Few restaurants are as romantic as Jaan. With its perch on the 70th floor of Equinox Complex, the dining room is a prime location for guests to sip champagne while taking in Singapore’s most distinctive sites – Singapore Flyer, Flower Dome, Marina Bay and surrounds – with one sweep of the eye. Ask for a table by the floor-to-ceiling window, which, with its chairs arranged to face the view, is ideal for that tete-a-tete. Service is discreet and near impeccable.
Regular patrons of Jaan will know that the captain of the kitchen changed late in 2015, when Julien Royer left to start his own outfit. His dishes, or a variation of them, are still served, which means diners can still order the Free Range Hen’s Egg with artichoke and chorizo iberico, a half-boiled egg punctuated by savoury bits of ham; and “Forest” Pigeon, where the bird atop a bed of hay and rosemary is shown to diners before its succulent meat is sliced and served on a plate with white polenta.

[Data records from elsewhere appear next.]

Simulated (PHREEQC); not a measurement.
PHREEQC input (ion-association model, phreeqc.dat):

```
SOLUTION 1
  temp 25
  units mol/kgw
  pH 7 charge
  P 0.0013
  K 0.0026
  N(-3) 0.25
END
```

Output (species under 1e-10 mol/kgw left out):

Royer’s successor, Kirk Westaway (also our Chef To Watch in this issue of Gourmet & Travel), has augmented the menu with his own creations, and when they are not overly fussy, such as chopped tomatoes stuffed into an heirloom tomato, they work.
His Landes Foie Gras, where pine dashi is poured over a composition of foie gras and cabbage, is inspired for the introduction of a bitter vegetable element.
Our recommendation is to settle in, order a bottle of wine from Jaan’s menu of some 500 labels, and sample the food with a delicious side of view.